As construction continues on two new buildings on West Main Street, Charlottesville officials continue to review possible changes to the zoning code to reduce the height and massing of future structures.
The presence of the 300-foot-wide Flats at West Village has become an issue in the Charlottesville’s City Council race.
“You talk to ten different people [about the Flats] you’re going to get ten different opinions about ten different aspects of the building,” said Missy Creasy, the city’s planning manager.
Creasy acknowledged that most people do not have a positive view of the building and proposed zoning changes are intended to minimize the chances of another similar structure.
West Main is currently split into southern and northern districts and developers have the opportunity to ask City Council for permission to go as high as 101 feet.
“People have been concerned about the special use permit and the ability to go that much higher and this is an opportunity to revisit that,” said Commissioner Genevieve Keller.
As part of a $340,000 study of the streetscape, the firm Code Studio has recommended changing that into eastern and western districts with the Drewary Brown Bridge as the dividing line.
Building heights would be restricted to 75 feet on the western side towards the University of Virginia and 52 feet on the east towards Downtown. Special use permits would only be available to increase residential density above the 43 units per acre allowed by-right.
The zoning changes were unveiled to the public in March. Council directed the Planning Commission to review them in June and they did so for three hours on August 11.
Planning staff asked several questions of commissioners, such as whether they agreed with the reduced building heights, whether first floors of buildings should be required to be 15 feet high and whether “building breaks” should be required every 200 feet to ensure to reduce the possibility that structures would be monolithic.
There would still be provision for a portion of buildings to go 16 feet higher in a structure known as an appurtenance. Commissioners were adamant that no residential units be allowed in that space, which can be no more than a quarter of the building’s footprint.
Commissioner Kurt Keesecker said the redefined zoning districts would give the city a chance to define a new vision for West Main.
“It seems like we’ve come to some consensus as a community that we want smaller, fine-grained development on the east side, and we’re generally okay with a little bit taller on the west side,” Keesecker said.

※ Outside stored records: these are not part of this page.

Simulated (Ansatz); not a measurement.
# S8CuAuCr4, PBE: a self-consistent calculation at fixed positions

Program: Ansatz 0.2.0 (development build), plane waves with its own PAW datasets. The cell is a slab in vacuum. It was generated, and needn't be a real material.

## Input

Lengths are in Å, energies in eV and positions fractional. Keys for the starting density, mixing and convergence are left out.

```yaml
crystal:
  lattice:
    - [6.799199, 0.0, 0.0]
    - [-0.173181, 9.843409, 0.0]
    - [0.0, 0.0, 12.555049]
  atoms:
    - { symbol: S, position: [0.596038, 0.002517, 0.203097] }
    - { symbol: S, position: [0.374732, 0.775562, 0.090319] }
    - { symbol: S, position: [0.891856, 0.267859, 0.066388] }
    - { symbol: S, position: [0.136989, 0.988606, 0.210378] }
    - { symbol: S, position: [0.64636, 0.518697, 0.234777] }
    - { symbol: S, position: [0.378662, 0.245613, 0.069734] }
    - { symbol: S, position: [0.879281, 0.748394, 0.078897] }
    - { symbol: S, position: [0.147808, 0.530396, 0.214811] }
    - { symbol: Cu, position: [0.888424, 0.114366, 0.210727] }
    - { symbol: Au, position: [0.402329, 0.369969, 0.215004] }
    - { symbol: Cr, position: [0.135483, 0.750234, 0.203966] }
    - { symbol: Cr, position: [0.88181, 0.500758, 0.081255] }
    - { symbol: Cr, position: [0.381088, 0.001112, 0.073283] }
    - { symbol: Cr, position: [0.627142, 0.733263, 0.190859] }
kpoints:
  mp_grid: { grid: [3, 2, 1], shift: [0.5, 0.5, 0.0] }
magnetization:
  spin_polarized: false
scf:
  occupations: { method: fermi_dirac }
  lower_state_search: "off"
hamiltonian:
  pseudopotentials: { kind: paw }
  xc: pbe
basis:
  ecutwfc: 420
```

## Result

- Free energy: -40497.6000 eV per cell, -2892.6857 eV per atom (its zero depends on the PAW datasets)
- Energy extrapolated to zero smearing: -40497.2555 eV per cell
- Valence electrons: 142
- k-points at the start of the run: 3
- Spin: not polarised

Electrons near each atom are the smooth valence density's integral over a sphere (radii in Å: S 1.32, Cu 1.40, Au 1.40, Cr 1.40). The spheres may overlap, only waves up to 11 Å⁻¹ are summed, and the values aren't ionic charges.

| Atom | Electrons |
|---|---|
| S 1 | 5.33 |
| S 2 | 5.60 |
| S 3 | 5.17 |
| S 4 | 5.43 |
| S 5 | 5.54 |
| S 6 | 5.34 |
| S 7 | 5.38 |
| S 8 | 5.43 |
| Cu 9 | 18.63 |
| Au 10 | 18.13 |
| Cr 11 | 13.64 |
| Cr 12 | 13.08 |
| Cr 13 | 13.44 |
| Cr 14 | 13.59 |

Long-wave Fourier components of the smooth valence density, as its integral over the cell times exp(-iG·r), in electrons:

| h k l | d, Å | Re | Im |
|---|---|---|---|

Commissioner Dan Rosensweig said he had lots of “heartburn” about reducing the building heights but said he could accept that outcome as a compromise.
“I have all sorts of problems with the Flats which is causing this whole problem but it’s not the height that that’s the problem,” Rosensweig said. “It’s the bulk plane, it’s the street front and it’s the rhythm along the street.”
The draft changes would allow residential uses on the first floor, but the minimum ceiling height would be set at 15 feet to allow for the spaces to be re-used as commercial space in the future.
Another question is what district the Amtrak station and the adjacent parking lot should be. Code Studio suggested putting the property in the western district to allow for taller buildings, but some Commissioners want it to remain in the east to only allow four story buildings.
“I understand the logic in terms of the economics but in terms of pure design, in my opinion the right urban design thing to do is lower buildings on that site,” Keesecker said. “I can’t imagine a tall building there with historic buildings on either side.”
However, Rosensweig said he was concerned that lowering the economic potential of that property would keep it as an undeveloped surface parking lot for many years.
The zoning changes originally restricted the role that would be played by the Board of Architectural Review by listing specific details of how buildings should look. West Main is its own architectural district and all structures need a certificate of appropriateness from the BAR.
“The consultants came to us with something that was more of a form-based code,” Rosensweig said. “There was a concern that would take the Board of Architectural Review too much out of the process and so there was some design discretion added back in.”
Commissioners appreciated the restored role of the BAR.
“The Board of Architectural Review is going to be very important and as critical as our review,” said Commissioner Jody Lahendro. “I’m going to depend on them to look at the details.”
“We want to preserve some flexibility in here so that we don’t have a cookie-cutter [approach],” said Commissioner Genevieve
Keller. “We are not some new neo-traditional community somewhere in Florida. It’s a corridor approaching a World Heritage site. We want it to look like Charlottesville.”
The planning commission will hold a public hearing on the zoning changes this fall. That will be followed by action by City Council. Council will also discuss the streetscape at its meeting Monday night.